I have a doubt about multi term entities. I want to create a NER model to identify products in texts, both specific product names but also more general, based on customer complaints. eg (specific: waze, spotify, iphone 6S 32Gb, Ford Taurus, etc., Barbie Doll, Smart TV LG 43 43uiS40), but also general products as smart tv, doll, etc. when it appears alone, without further specification. The problem is when I try to use ner.teach if SMART TV LG 43 appear in the text, prodigy tends to highlight only smart tv. If I accept it reinforces the behaviour and will allways show only smart tv and never highlight the full product SMART TV LG 43. Am I doing something wrong?

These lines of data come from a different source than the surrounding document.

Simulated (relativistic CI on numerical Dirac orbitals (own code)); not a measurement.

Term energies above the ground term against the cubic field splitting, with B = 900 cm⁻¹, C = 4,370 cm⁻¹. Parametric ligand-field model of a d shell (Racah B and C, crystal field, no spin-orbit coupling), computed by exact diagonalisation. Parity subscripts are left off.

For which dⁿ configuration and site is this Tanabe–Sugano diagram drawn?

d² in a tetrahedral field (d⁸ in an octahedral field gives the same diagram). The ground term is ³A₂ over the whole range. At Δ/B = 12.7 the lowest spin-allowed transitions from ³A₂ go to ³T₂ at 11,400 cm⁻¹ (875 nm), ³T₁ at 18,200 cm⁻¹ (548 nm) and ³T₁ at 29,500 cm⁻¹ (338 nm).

Hi! If you want to use binary annotation with a model in the loop, you’re always giving feedback on the suggestion in this exact context. So you should definitely reject incomplete spans. This way, you’re telling the model “no, this particular analysis of the text is incorrect”, the weights will be updated to reflect that particular decision and the model will “try again” with a different analysis, hopefully moving towards more correct entity boundaries.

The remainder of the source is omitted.